Say goodbye to Cognac and extend a warm welcome to Metaxa!
Whenever I go to Vinexpo, the major wine exhibition held in Bordeaux every two years, I always spend my last day in the building that houses the alcoholic beverages. First of all, this is where you find the most attractive girls, cast in the role of eye candy at the stands of the distillers. But it is also where you have the opportunity to try newly created alcoholic drinks from some amazing companies and incredible places. As a rule, everything is awful! Novel names and impressive bottle do not suffice to convince buyers that these products have a future, but the potential profits are so enormous in the event they do succeed that each year dozens of would-be “Johnnie Walkers” try their luck on the exhibition circuit. (I still feel shivers when I recall the alcoholic tea launched by a Slovakian company at the last Vinexpo). It appears that human inventiveness has been exhausted when it comes to distillation and it is now extremely difficult, if not impossible, to compete with the well established, classic spirits and liqueurs. Cases like Malibu – which hit the international market in the early 1980s – or the tragic Chambord (there’s no accounting for taste), are very rare.

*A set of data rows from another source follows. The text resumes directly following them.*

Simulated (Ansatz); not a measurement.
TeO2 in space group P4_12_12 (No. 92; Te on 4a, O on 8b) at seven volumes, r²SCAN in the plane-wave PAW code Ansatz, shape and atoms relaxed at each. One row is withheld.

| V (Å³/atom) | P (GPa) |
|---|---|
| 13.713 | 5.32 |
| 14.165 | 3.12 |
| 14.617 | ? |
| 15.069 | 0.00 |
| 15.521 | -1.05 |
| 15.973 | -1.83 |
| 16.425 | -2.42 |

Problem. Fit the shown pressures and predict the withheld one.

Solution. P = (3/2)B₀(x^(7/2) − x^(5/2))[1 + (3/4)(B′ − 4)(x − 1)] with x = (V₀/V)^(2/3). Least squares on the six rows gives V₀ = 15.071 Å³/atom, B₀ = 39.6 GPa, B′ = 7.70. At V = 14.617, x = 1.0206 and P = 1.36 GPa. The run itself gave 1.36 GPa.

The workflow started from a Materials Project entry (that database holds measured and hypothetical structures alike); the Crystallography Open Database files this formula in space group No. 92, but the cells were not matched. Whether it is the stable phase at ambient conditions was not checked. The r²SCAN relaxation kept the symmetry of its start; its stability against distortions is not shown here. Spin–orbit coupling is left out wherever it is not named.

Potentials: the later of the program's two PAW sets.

Which is why any drink capable of combining history with an original and, if possible, pleasant taste, has particular value. And this is the case with Metaxa, Greece’s most misunderstood alcoholic beverage. In 1989 the – centenarian then – company was sold to Grand Metropolitan (now, after mergers, Diageo) and later to the Remy Cointreau group. In the chaos of multinational trademarks, the small-scale Greek brand became lost and with no support whatsoever soon fell into disrepute.
This was a huge mistake, because Metaxa is a truly marvellous drink, unrivalled anywhere else. I appreciate that it belongs to the liqueur family (although it is by no means as sweet as others in that category), like Drambuie, which is also a unique and irreplaceable drink, made from malt whisky. Metaxa is an aged blend of noble wine distillates, sweet Samos wine along with various herb and floral extracts. Rose petals, from the mountains of Corinthia, are one of the ingredients that play a decisive role in shaping Metaxa’s personality and is easily perceivable by the nose. The result is a rich, sweet drink, extremely smooth, easy to drink and aromatic, complex and indeed unexpectedly dense in its more expensive versions. I believe it is easily on a par with dozens of other, better known drinks with more successful commercial careers. It’s just that for many years Metaxa’s marketing had been a complete disaster, probably because no one in those massive companies took it seriously or believed in it.
This situation has already changed and will continue to change even more for the better. Don’t be surprised if in a few years you see that Metaxa has acquired an image equivalent to that of the finest liqueurs and no longer has any need to go to... Vinexpo!
What happened, quite simply, is that the company’s helm has been taken over by the former CEO who is not only highly experienced, but above all a “believer” in the product’s high quality. Panos Sarantopoulos*, with professional experience in both Cognac and Champagne and studies in the USA and France, by a strange coincidence grew up in the same neighbourhood of Metaxa’s cellars at Kifissia (“I used to play football in front of the factory”) and returned to Greece in 2011 with the aim of taking the company to new heights. Bearing in mind the innovations he introduced at Champagne’s historic House of Krug (where, at the age of 38, he became the first CEO not related to the homonymous family), there can be no doubt that the restructuring and re-launch of the House of Metaxa will succeed and very soon. The company has already introduced a number of innovations, including the “Academia Metaxa” (a programme to inform professionals and thereby create “ambassadors” all over the world), “Villa Metaxa” (a villa at Sounion for special guests, whose decoration embodies the “Metaxa lifestyle” and a series of targeted actions abroad, such as sponsorship of the artificial beaches created in major European cities on riverbanks during the summer. All this, to anyone who in the past had witnessed the spasmodic marketing of the lethargic brand, is revolutionary to say the least.
Of course, none of this would mean anything at all if the product itself lacked intrinsic value. I don’t know how similar the “recipe” of the House’s founder, Spyros Metaxas, is to today’s; what I do know is that “Metaxa Master” Constantinos Raptis (photo), head of production for the past 25 years, has done a tremendous job of creating intriguing blends of Metaxa in various stages of development. It is the best guarantee that the high quality will be maintained and that in the future we will see new products being launched depending on developments with the company’s stock of hundreds of barrels in its cellars. Raptis has already “signed” two new creations, Metaxa 12 Stars (presently available at certain Duty Free shops) and Metaxa Private Reserve, both of exceptional quality.
Generally speaking, the entire range of products is characterised by
incomparable value for money and sophisticated packaging that is far removed
from the tacky efforts of the past. Metaxa is a unique liqueur that also makes an
ideal gift for foreign friends seeking a “taste of Greece”.